From fcfecf63105df073d9d5ce71feff10195c7991e0 Mon Sep 17 00:00:00 2001
From: Jindrich Matousek <jindrich.matousek@gmail.com>
Date: Thu, 9 Mar 2023 16:32:29 +0100
Subject: [PATCH] Fix usage of `aux_input["min_input_length"]` when running
 `test_run()` during training

---
 TTS/tts/models/vits.py     |  2 +-
 TTS/tts/utils/synthesis.py | 10 +++++-----
 2 files changed, 6 insertions(+), 6 deletions(-)

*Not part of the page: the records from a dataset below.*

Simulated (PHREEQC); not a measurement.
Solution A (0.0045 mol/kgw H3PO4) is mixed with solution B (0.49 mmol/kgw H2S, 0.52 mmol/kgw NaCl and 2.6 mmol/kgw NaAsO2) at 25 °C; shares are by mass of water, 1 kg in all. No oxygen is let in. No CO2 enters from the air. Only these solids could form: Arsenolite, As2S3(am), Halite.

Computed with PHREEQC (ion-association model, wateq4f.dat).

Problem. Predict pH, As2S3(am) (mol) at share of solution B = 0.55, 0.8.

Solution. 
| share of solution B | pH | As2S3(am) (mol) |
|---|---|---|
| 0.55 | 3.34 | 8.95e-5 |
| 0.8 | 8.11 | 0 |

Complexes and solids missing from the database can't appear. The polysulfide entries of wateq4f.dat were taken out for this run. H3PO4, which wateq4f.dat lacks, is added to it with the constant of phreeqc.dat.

diff --git a/TTS/tts/models/vits.py b/TTS/tts/models/vits.py
index 28f91a73..a6dbf2e0 100644
--- a/TTS/tts/models/vits.py
+++ b/TTS/tts/models/vits.py
@@ -1175,7 +1175,7 @@ class Vits(BaseTTS):
                 )
             # JMa: set minimum duration if required
             # w = self._set_min_inference_length(torch.exp(logw) * x_mask, aux_input["min_input_length"]) if aux_input["min_input_length"] else torch.exp(logw) * x_mask
-            w = self._set_min_inference_length(x_input, torch.exp(logw) * x_mask, aux_input["min_input_length"]) if aux_input["min_input_length"] else torch.exp(logw) * x_mask
+            w = self._set_min_inference_length(x_input, torch.exp(logw) * x_mask, aux_input["min_input_length"]) if aux_input.get("min_input_length", 0) else torch.exp(logw) * x_mask
             # JMa: length scale for the given sentence-like input
             length_scale = aux_input["length_scale"] if aux_input["length_scale"] else self.length_scale
             w *= length_scale
diff --git a/TTS/tts/utils/synthesis.py b/TTS/tts/utils/synthesis.py
index 30e1dcb0..59897452 100644
--- a/TTS/tts/utils/synthesis.py
+++ b/TTS/tts/utils/synthesis.py
@@ -30,7 +30,7 @@ def run_model_torch(
     style_text: str = None,
     d_vector: torch.Tensor = None,
     language_id: torch.Tensor = None,
-    aux_input: Dict = {"durations": None, "length_scale": None, "min_input_length": 0},
+    aux_input: Dict = {},
 ) -> Dict:
     """Run a torch model for inference. It does not support batch inference.
 
@@ -49,9 +49,9 @@ def run_model_torch(
         _func = model.module.inference
     else:
         _func = model.inference
-    # JMa: propagate `durations``, `length_scale``, and  `min_input_length` to `aux_input`
-    #      to enable changing length (durations) per each input text (sentence) and to set
-    #      minimum allowed length of each input char/phoneme
+    # JMa: propagate other inputs like `durations``, `length_scale``, and  `min_input_length`
+    #      to `aux_input` to enable changing length (durations) per each input text (sentence)
+    #      and to set minimum allowed length of each input char/phoneme
     #   - `length_scale` changes length of the whole generated wav
     #   - `durations` sets up duration (in frames) for each input text ID
     #   -  minimum allowed length (in frames) per input ID (char/phoneme) during inference
@@ -114,7 +114,7 @@ def apply_griffin_lim(inputs, input_lens, CONFIG, ap):
     return wavs
 
 
-# JMa: add `aux_input` to enable extra input (length_scale, durations)
+# JMa: add `aux_input` to enable extra input (like length_scale, durations)
 def synthesis(
     model,
     text,